Translated and adapted from an article by Jaime Poniachik
The novel Flatland was written en 1884 by Edwin A. Abbot. This novel describes a fantastic, two-dimensional, flat world. Hence the name of the novel. This world has living beings. They have only two dimensions and they move in a plane which they cannot abandon.
It is not difficult to imagine a bi-dimensional reality. An amoeba, for example, laid on a flat surface is essentially living on a two- dimensions reality. It will explore and get food moving its pseudopods up and down, left and right, but not above or below its “body”.
In the same way that there is a three-dimensional world (ours), and the amoebas two-dimensional world, we can try to imagine how a four-dimensional world would be. Please note that we are talking about a four dimensional spatial world. Time is commonly regarded as an additional dimension, but it is not spatial (and we cannot easily move on it back and forth).
The Mystery of the Yellow Room
In “The Mystery of the Yellow Room”, suspense master Mr. Gaston Leroux (author of “The Phantom of the Opera”), proposes the following enigma: A woman that has been attacked nearly to death, is found in a locked room. A similar case is proposed by Edgar A. Poe in his story, “The Murders in the Rue Morgue”. In both cases, the authors finally give the reader a plausible explanation of how the crimes were executed inside rooms apparently locked from the inside.
A three-dimensional being could execute the perfect crime in a bi-dimensional world. A crime that even Leroux or Poe would not be able to explain.
In a bi-dimensional world, a locked room could be, for example, a rectangle. No creature from this bi-dimensional world would be able to enter the locked room, unless it forced its doors or opened a hole in its walls (the rectangle perimeter).
But a three-dimensional assassin could easily enter the locked room from the third dimension, commit the crime and abandon the locked room, leaving no trails behind.
In the same way, a criminal from a four dimensional reality could easily enter a perfectly locked three-dimensional room without touching its walls, its ceiling or its floor. It almost makes you look behind your back in awe.
A peek into hyperspace
What is the aspect of a four-dimensional object? We will try to imagine an hypercube, a cube of four dimensions.
To try (somehow) to imagine the hypercube we will explore its analog bodies on lesser dimensions.
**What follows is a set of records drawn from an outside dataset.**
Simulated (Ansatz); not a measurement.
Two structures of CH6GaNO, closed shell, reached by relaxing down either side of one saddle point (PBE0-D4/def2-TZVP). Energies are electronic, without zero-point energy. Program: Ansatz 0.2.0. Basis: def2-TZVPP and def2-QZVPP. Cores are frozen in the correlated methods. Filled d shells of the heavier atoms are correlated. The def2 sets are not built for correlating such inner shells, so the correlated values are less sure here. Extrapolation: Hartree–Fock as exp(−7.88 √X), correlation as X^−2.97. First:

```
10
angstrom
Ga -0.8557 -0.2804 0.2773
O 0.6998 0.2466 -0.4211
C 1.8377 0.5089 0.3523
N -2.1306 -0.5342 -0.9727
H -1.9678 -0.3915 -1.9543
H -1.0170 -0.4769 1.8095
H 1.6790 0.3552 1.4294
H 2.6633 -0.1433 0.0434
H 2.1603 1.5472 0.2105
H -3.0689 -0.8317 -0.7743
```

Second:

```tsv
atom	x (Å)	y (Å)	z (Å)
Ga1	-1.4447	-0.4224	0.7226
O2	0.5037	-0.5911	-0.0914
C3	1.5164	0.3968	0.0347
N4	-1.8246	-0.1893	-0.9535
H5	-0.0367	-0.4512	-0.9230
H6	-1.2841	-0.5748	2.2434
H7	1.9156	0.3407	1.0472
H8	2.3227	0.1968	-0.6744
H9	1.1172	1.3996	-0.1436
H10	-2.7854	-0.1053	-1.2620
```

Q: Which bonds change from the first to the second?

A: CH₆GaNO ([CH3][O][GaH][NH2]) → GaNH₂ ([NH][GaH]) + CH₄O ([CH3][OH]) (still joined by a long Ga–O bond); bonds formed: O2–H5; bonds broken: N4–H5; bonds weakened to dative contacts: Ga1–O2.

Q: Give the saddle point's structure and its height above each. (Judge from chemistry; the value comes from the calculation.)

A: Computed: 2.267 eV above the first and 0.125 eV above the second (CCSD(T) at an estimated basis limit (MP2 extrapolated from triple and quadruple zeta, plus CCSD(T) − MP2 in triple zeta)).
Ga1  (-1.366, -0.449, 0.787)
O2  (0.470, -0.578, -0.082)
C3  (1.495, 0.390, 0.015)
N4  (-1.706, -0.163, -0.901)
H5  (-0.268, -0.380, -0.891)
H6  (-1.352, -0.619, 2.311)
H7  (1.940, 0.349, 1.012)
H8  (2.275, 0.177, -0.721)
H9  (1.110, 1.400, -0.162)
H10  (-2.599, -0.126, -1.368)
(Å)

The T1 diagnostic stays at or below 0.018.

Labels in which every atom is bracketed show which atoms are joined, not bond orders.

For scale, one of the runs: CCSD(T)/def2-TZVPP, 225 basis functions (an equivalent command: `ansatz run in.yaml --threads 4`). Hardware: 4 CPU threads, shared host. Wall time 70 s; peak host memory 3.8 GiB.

Let’s start by the square. The square is a figure. It is flat, it has only two dimensions. It can be built using one-dimensional elements. Let’s say that we take a pair of segments. Then we connect their vertices using another pair of equal length segments. Using one-dimensional elements (the segments) we have built a two-dimensional figure, the square. This can be seen in figure 1.
Figure 1 – A square, a 2-D figure built using 1-D segments
We can also imagine that the square “connects” between two 1-D universes, the upper segment and the lower segment.
Now let’s climb to the third dimension. A cube can be built in a similar way as we built the square. This time we draw a square in one plane, and then another square in a parallel plane. If we connect each one of the vertices of the top square with the bottom square, we get a cube, as shown in figure 2.
Figure 2 – A cube, a 3-D body built connecting 2-D squares
Now let’s imagine we have a cube floating in space. We have another cube floating on another three-dimensional space. If we connect all eight vertices from one cube with those of the other cube, we have built an hypercube.
Representing such a beast is a little more complicate than telling how to build it. A possible representation (in two dimensions!) of an hypercube is shown on figure 3. If we were able to see four dimensions, we would see that all its edges are ortogonal by pairs, as they are in the square and in the cube.
Figure 3
Counting the elements
A square has a single face, four vertices and four edges
We climb another dimension to 3-D. There we find that the cube has six faces, eight vertices and twelve edges.
When we climb to the fourth dimension, we find that the tesseract has sixteen vertices.
On the following table we can see elements for each figure or body, starting from the first dimension and climbing into the fourth dimension:
Vertices | Edges | Faces | Bodies | |
Point | 1 | – | – | – |
Segment | 2 | 1 | – | – |
Square | 4 | 2 | 1 | – |
Cube | 8 | 12 | 6 | 1 |
Tesseract | 16 | 32 | 24 | 8 |
The quantity of vertices for each figure follows a simple rule, it is 2 to the power of the dimension. But the formula for the quantity of edges, faces, etc. are a bit more complicated.